Coffee and donuts are a classic morning breakfast that so many of us crave. In fact, that craving is universal, and based in science. Researchers have found that the combination of the caffeine and glucose help rev up the brain, increasing attention and memory.
These sweet, Espresso Custard-Filled Donuts, paired with a rich White Chocolate Hazelnut Café au lait, using oat milk, make for a simple, yet satisfying, breakfast combination, perfect to get you started in the morning.
Espresso Custard-Filled Donuts
2-1/2 tsp active dry yeast
2/3 cup whole milk
3-1/2 cups all-purpose flour
1/3 cup sugar
2 tsp salt
7 tbsp unsalted butter, room temperature
For the coating, 1 cup granulated sugar
For frying, canola oil
In the bowl of an electric mixer, fitted with the dough hook (you can also prepare by mixing by hand), combine yeast and milk, and allow yeast to dissolve. Add flour, sugar, salt and eggs to yeast/milk mixture, and mix on low speed until the dough begins to come together, approximately 3 minutes.

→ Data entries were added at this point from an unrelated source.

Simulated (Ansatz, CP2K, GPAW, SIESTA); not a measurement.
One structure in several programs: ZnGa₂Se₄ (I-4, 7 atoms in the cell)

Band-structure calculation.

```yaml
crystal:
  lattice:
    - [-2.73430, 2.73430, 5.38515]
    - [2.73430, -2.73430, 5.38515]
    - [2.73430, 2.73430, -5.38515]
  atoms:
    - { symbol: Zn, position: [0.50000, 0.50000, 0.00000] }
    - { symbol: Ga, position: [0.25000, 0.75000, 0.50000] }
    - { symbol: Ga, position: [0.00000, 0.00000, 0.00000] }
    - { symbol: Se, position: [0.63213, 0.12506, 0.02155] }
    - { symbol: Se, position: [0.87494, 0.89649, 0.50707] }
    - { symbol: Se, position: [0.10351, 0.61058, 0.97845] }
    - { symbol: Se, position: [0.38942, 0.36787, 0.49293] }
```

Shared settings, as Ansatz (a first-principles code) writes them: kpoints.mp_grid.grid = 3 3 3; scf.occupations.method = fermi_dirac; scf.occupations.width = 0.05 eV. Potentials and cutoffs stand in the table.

Add butter, 1-2 Tbsp at a time, mixing after each addition, until butter is incorporated into dough. Once combined, and dough is soft, wrap dough tightly in plastic wrap and place in the refrigerator for at least 6 hours. You can leave it in the refrigerator up to 24 hours.
Once chilled, remove from refrigerator. Line a baking sheet with parchment paper lightly oiled with cooking spray, or butter, the set aside. Place the dough on a floured work surface and gently roll the dough into a 12” square, about ½” thick. Cut the dough into 9 pieces using a 3-1/2” round cutter. Transfer dough to baking sheet and cover with a lightly oiled piece of plastic wrap. Allow to rise in a warm place until they have doubled in height, about 2-3 hours.
When ready, over medium-high heat, heat oil in a large, heavy-bottomed pan with oil, around 3” deep, until it reaches 350 degrees F on a deep-fry thermometer. Meanwhile, line a baking sheet with paper towels, or place a wire rack on the sheet, for draining.
Working with 2-3 donuts at a time, place them in hot oil and fry until golden brown, 2-3 minutes. Carefully turn donuts over and fry for 2-3 minutes more. Use a slotted spoon to remove, place donuts on the lined baking sheet. Continue with the remaining dough.
Once the donuts are cool enough to handle, dredge them in the sugar and evenly coat. Return donuts to baking sheet to allow to cool for 30 minutes before filling.
While donuts are cooling, prepare the Espresso Custard filling.
To fill the donuts, poke a hole in the side of each donut, and fill with pastry cream.
Donuts are best the day they are made.
2 cups whole milk
¼ cup, plus 1/3 cup sugar
1 Tbsp freshly ground espresso powder (Get recipe here)
2 large eggs yolks
1 large egg
¼ cup cornstarch
2 Tbsp unsalted butter
1 tsp vanilla
Combine milk, ¼ cup sugar and homemade espresso powder in a medium saucepan and bring to a boil over medium heat. Meanwhile, in a separate bowl, whisk together eggs yolks, whole egg, 1/3 cup sugar, and cornstarch.
Once milk begins to boil, remove pot from heat, and ladle a small stream of milk mixture into the egg mixture, whisking vigorously to prevent the eggs from curdling. Continue to add more of the milk mixture, whisking, until about half of the milk mixture is incorporated into the eggs. Pour mixture back into sauce pan. Continue to cook whisking constantly, until it begins to thicken and have pudding consistency.
Remove from heat and add butter and vanilla, stirring to incorporate. Place in a heat-safe bowl and cover with plastic (directly on the custard) and refrigerate until mixture has cooled to at least room temperature.